Is this Central the same Central that’s in the Valley Conference? Or, with the nickname “Bobcats,” is it the one in Knoxville, TN? If the latter, then Milford has stolen its team colors. Maybe it’s the one in Phoenix or in San Angelo, TX. Seeing a team in mauve, pink and black is also a little refreshing though I’ve gotta wonder how their boys’ teams pull it off. I don’t know squat about volleyball uniform numbering so I can’t vouch for whether 64 is an appropriate number for a volleyball player. I have a hunch it’s some kind of secret message, kind of like Rubin’s goodbye and Prisoner reference in the July 7 strip. The number 5, of course, refers to the number of people in the stands and the number 17, dunno, maybe the number of people who read Gil Thorp on the regular?
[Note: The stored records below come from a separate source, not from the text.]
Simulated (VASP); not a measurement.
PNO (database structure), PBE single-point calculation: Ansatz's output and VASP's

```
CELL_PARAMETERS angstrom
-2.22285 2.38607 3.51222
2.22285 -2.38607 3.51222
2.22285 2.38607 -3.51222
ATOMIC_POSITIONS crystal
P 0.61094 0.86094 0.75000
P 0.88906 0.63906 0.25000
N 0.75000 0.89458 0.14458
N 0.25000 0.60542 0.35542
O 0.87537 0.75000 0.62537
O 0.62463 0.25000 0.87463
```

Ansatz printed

Anyhoo, here’s a pic of the original No-Name Defense. See if you can name any of them without Googling. I’ll post the answers on Wednesday.

September 9, 2022

Bonfire? No, volleyball..

Filed under: confusing dialogue, Milford Alumni, Pissy faced minor character, Volleyball — robmize2013 @ 6:03 pm

As we wait anxiously for the annual bonfire to kick off the football season (if there is any) we hone in on a JV volleyball game coached by Cami Ochoa, who was just a student lo a few months ago. Yes all of us go through the thought of someone younger then us in a leader position as we get further away from high school (the school principal at mine is only 2 years older then me, and the football coach is 17 years younger). Its tricky to have respect for someone who used to be your colleague but good coaches and leaders draw the line between friendship and coaching your friends. I never wanted to get too close to any of my bosses or players I coached/managed. And I hope Cami follows that edict. But we’ll see.

Dont know why the team is proud of Cami yet. Unless its for being hired to coach them at such a young age.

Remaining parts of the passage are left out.